Learning about how ice flows and breaks apart in Antarctica is an important part of better understanding how fast sea level rise might be. Now, NASA is tracking how tides influence the ice shelves in Antarctica.
Ice shelves are floating extensions of the Antarctic and Greenland ice sheets. With that said, they're not stationary in the water. Instead, this ice rises and falls and even bends with the tides. These motions can eventually cause pieces of ice to break apart.
In order to better understand this motion and how it affects ice shelves, the researchers installed instruments on the Nansen Ice Shelf. This shelf is about 30 miles long and sticks out from the coast of Antarctica.
"Ice shelves are very important for holding back ice flow behind them because what they're essentially doing is acting as a plug; as soon as you remove them, there's nothing there preventing the ice mass from moving quickly down," said Christine Dow, one of the researchers. "It's a particular worry at the moment that the ice shelves around Antarctica are going to break up, and we're going to see an unprecedented speed-up in the ice coming from the center of the ice sheet."
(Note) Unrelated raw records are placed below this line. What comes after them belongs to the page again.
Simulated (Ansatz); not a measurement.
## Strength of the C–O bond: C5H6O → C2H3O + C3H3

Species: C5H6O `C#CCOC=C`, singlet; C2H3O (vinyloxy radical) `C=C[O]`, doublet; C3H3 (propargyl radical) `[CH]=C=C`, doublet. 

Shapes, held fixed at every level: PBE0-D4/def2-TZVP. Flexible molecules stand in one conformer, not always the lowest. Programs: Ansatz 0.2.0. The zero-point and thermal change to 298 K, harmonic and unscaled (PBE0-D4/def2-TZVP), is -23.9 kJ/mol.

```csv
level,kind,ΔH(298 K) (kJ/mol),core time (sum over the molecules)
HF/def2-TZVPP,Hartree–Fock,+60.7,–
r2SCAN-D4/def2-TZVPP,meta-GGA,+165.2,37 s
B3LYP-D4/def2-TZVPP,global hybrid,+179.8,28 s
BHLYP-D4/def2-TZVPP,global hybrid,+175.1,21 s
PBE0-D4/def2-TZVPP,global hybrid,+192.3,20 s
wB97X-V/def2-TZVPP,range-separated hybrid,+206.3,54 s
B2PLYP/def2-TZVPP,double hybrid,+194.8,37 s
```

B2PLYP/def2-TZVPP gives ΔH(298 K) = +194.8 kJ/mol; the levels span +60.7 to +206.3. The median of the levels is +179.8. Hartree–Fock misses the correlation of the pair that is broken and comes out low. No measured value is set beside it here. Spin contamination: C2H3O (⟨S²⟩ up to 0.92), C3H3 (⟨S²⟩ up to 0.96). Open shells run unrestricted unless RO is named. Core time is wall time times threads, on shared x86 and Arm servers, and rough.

The researchers installed GPS stations in the middle section of the ice shelf, where ice floats freely on ocean water. After collecting the data, the researchers hope to incorporate the measurements into ice sheet models to further study how ocean tides bend ice shelves vertically and affect the flow of ice toward the ocean.
"Examining how the ice shelf responds to tides helps us get at the dynamics of how the ice flows and we're hoping will help with future computer simulations, in particular of where the grounding zone is," said researcher Ryan Walker. "If you're going to be making a model of the system, you want to know everything that you can about it. Actually seeing it gives you a bit more of a feeling for what sort of assumptions you can make, which things are essential and which things are oversimplifications."
The findings could allow researchers to better model ice sheets, which will be huge in the face of ongoing climate change.